That’s why Siemens has developed a system called Simetal RCB Temp, which consists of an optical sensor that can determine the temperature of the molten metal in the steel production process (over 1,500 degrees Celsius) at shorter intervals than was previously the case. As a result, the best time to tap can be determined more exactly, thus saving time and energy and increasing work safety.
To produce steel in electric arc furnaces, scrap metal is melted down in a process that requires the temperature of the molten metal to be exactly and reliably measured. RCB Temp makes optimum melting sequence times possible, resulting in lower energy consumption and operating costs. Previously, the temperature had to be measured with measurement cartridges through the open slag door, because optical measurement systems are too sensitive to heat and soiling to be installed inside the furnaces. Manual measurements are strenuous, hazardous, and limit the number of measurements that can be taken until the steel is tapped. Siemens Industry has now successfully integrated the RCB (Refining Combined Burner) system into a robust optical temperature sensor.

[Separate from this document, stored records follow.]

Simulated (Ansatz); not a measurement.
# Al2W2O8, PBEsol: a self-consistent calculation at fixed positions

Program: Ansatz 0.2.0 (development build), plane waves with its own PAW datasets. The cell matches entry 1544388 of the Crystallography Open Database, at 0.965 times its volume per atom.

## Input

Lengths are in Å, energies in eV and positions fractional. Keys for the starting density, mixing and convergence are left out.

The RCB system consists of a burner for melting the scrap metal and a lance for injecting a precisely concentrated stream of oxygen into the liquid steel. In order to measure the temperature, an inert gas is injected into the steel instead of oxygen. The gas stream enables the system to “look” into the molten metal like an eye, allowing the optical sensor at the rear of the lance to detect the liquid steel’s infrared radiation. The resulting data is used to calculate the temperature of the molten metal with the help of a special algorithm. The system doesn’t require measurement cartridges and can measure temperatures through a closed slag door and when heating power is on. And because the sensor is positioned at the rear of the lance, it is protected against damage when scrap iron is fed into the furnace.
Arc furnaces can easily be retrofitted with Simetal RCB Temp when they are shut down for maintenance. The system can increase productivity by up to two percent so that the investment is recouped in less than six months.